Triggers warnings are statements that some professors are being asked to put on syllabi on certain works of literature and/or film warning students of their content. An example would be a warning that The Adventures of Huckleberry Finn contains racism or that The Great Gatsby contains domestic violence. Apparently, this started to accommodate students with PTSD (Post-Traumatic Stress Disorder). Stressful events in books and films can trigger trauma in the victims of PTSD. But I would think that if you had PTSD and you were attending a college course, shouldn't you go in prepared that perhaps everything you read or view could contain a trigger? If the trigger warnings stopped with PTSD, it wouldn't be so absurd, but being extended much further. 

The first problem I have with this is that knowledge comes from being challenged. You go into college believing the world to be a certain way and you are challenged to think something else. You shouldn't be prepared or warned for this challenge. You should be knocked over the head with it. College is the place where the world should be in your face challenging your every fiber of belief.  If it makes you cry or scream so be it, you are young, you will get over it. Students at Oberlin College, University of California (Santa Barbara), University of Michigan, Rutgers University and George Washington University among others have asked for trigger warnings to be put on syllabi. When I was in college we asked our colleges for really stupid things too. It was a great learning experience to be told NO. College is a great place to mature. 

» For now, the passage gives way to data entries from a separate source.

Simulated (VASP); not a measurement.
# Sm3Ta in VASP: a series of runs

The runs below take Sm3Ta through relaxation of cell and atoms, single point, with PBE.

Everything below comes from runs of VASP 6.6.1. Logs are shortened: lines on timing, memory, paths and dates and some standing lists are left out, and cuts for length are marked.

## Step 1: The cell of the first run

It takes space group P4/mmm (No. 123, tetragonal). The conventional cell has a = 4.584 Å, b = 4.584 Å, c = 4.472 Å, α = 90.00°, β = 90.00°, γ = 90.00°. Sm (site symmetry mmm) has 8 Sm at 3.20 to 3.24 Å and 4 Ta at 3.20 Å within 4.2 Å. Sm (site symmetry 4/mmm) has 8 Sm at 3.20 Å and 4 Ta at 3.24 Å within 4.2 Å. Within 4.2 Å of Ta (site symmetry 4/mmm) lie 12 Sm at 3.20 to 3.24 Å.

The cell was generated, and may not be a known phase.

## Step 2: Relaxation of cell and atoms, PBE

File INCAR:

This brings me to my second point, what kind of pansies are we bringing up in this country? Huckleberry Finn was read by slaves. That's right some of them could read! Their victimhood (violence, rape, racism etc.) is far greater than any of us had to face. Mark Twain toured the country with other abolitionists reading his work. Former slaves attended these readings. If they didn't need a warning, you shouldn't either.  Regardless of how traumatic your experiences have been, it pales in comparison to these people. The first step to higher learning ... get over yourself.

My third point is where I really lose patience with the left. Labeling anything, however well intentioned and innocuous is censorship, even if you are doing so only on a syllabus. You are changing the perception of the reader. If you label The Merchant of Venice with a warning of anti-Semitism, the reader is going to read it differently than if you didn't see that label. In doing so, you are altering the experience of the reading, tainting the discourse and worst of all, destroying the text. You are putting your perceptions of the text over the readers. If I am warned that Mrs. Dalloway contains a suicide, I am going to reading it expecting suicide on every page. You might as well rename trigger warnings, spoiler alerts. A trigger warning ruins this book for all the readers, just in case, there is someone in the class that was traumatized by suicide. The left is usually against censorship, unless it is the left that is censoring, then they are fine with it. Actually, they are gleeful in their righteousness.  Stamp an R on that movie, stamp an M on that video game ... the left know better than you do on what you and your kids can be exposed to. This is what the left spends their time on. You really have to wonder how the left will respond when a right winger comes along and demands a warning on a Leaves of Grass because of their homo-phobia or on Things Fall Apart because of their xenophobia. No, that isn't allowed. Censorship is only allowed when the left does it!

Where does this lead? Warnings on syllabi surely will lead to warnings on books. The pansies will graduate and wander into a bookstore with their new expendable income. They might buy a book that has sexism in it and they weren't warned about it (insert dramatic music here). Bookstores, Amazon and libraries will have warnings on books. Once there is a rating system on books, then publishers will publish for the rating. Presently Hollywood test screens films and will often send them back to the director saying they need more sex to get the R rating or remove a word or two to get the PG13 rating. Is this where publishing is going? 

I am grateful that most professors are fighting this.This is where the strength of tenured positions come in. Young untenured professors are afraid to fight this because they fear retaliation. Freedom to pick and chose what is in your course and how to approach the subject, should be in the teachers hands ... not the students. If you fear being challenged as a college student, perhaps college is not the right place for you. If you can't handle Huck's racism, you are probably not ready for the workforce and world outside your campus.